Notes from 'How an Economy Grows and Why It Crashes'
How an Economy Grows and Why it Crashes uses illustration, humor, and accessible storytelling to explain complex topics of economic growth and monetary systems.
How an Economy Grows and Why It Crashes incorporates the spirit of the original while tackling the latest economic issues. With wit and humor, the Schiffs explain the roots of economic growth, the uses of capital, the destructive nature of consumer credit, the source of inflation, the importance of trade, savings, and risk, and many other topical principles of economics.
Here is a summary from Devin Cooper’s customer review:
Understanding how the economy crashes from the Austrian point of view can be very complicated. You have to know capital theory, what interest rates are, how resources are coordinated, etc. Many people do not have the time to learn all of this.
Peter Schiff’s book tries to take these complicated theories and teaches his readers through a short story about the progression of a small island economy. Peter’s book is an updated version of his father’s book How an Economy Grows and Why It Doesn’t by adding recent events and characters to the story.

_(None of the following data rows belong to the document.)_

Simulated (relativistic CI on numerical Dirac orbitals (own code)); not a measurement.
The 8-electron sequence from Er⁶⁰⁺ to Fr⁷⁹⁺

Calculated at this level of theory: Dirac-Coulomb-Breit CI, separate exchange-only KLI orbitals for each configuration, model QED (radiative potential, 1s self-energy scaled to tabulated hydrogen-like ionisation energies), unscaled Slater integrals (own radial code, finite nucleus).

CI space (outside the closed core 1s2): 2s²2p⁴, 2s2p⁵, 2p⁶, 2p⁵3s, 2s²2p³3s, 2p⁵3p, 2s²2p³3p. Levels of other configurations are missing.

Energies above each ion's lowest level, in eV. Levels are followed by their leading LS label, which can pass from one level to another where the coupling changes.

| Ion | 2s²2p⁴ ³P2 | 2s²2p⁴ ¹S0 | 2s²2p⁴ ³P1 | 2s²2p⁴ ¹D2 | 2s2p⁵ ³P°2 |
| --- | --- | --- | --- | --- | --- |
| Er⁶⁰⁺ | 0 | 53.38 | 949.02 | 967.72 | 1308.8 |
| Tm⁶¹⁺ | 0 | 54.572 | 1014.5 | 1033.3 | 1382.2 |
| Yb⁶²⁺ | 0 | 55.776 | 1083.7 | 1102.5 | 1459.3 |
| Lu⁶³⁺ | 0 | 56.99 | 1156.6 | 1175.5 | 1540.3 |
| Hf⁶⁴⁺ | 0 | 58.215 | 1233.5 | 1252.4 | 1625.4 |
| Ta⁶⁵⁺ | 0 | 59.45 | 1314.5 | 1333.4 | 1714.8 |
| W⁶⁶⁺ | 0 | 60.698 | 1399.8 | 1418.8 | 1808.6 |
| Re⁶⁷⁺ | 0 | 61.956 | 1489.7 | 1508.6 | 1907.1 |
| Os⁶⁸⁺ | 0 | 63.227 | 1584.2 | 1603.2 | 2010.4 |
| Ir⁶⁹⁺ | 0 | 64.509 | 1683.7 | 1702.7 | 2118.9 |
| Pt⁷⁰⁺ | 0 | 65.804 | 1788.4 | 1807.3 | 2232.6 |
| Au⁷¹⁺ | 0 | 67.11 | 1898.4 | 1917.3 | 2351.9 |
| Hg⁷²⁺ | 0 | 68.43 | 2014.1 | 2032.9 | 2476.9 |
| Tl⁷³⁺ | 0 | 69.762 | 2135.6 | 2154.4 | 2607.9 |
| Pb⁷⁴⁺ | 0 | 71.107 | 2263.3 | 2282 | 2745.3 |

The book introduces us to a little bit of the history of the science of economics in the last hundred years. Peter talks about the early Austrians and the rise of Keynesianism in the 1930s as a counter to the Great Depression. Keynesianism became the dominant paradigm and has plagued economics and the world since.
Once Upon a Time
The story starts with three islanders – Able, Baker, and Charlie. They were in dire poverty. The only resource they can gather is fish, and only one per day since they are using their bare hands (just enough to survive in this story). Since they consumed everything they caught, there were no savings in case something bad had happened.
But they wanted more for their lives than spending the entire day catching one fish. Able came up with an idea to create a fish catcher, but in order to create this device, he must sacrifice a day and become on the verge of starvation to try and produce this net since there are no savings. When he created this net, his productivity doubled as he is now able to catch two fish per day.
Throughout the book, Peter slips in economic ideas by explaining what the islanders are doing and sums up these ideas at the end of each chapter. For example, when Able created the net, he had to sacrifice eating a fish for a day, which meant he under-consumed, in order to create a net, or a capital good.
As the story progresses, as there are now savings thanks to Able’s invention of the net, economic expansion accelerates. Able is able to do more than just fish because he now has a net. As they continue to save and create capital goods, their lives become better.
The story continues with an explanation of other economic theories, such as the interest rate and what they do, why banks are created, how trade expands, the division of labor, and finally, how governments inflate the currency and drive interest rates lower to create an economic boom with an inevitable crash.
The story ends and Peter shifts to the modern day, as he explains how the bursting of the dot-com bubble and George Bush and Alan Greenspan’s heavy intervention into the market has fueled the bubble for the housing bubble and created the crash. He continues to describe how the government, instead of learning from the lessons of the past, keeps trying the same thing that caused the last crisis. When Obama came to office, he did the same thing Bush did, which was to stimulate the economy in order to make it look good for re-election. So if you really want to understand the cause of recessions in an easy and fun manner, Peter Schiff’s book will tell you a good story.
As a layman in economics, I have gained some rough understanding of the principles of economics by reading this fable-like book, and I will also start to learn about economics.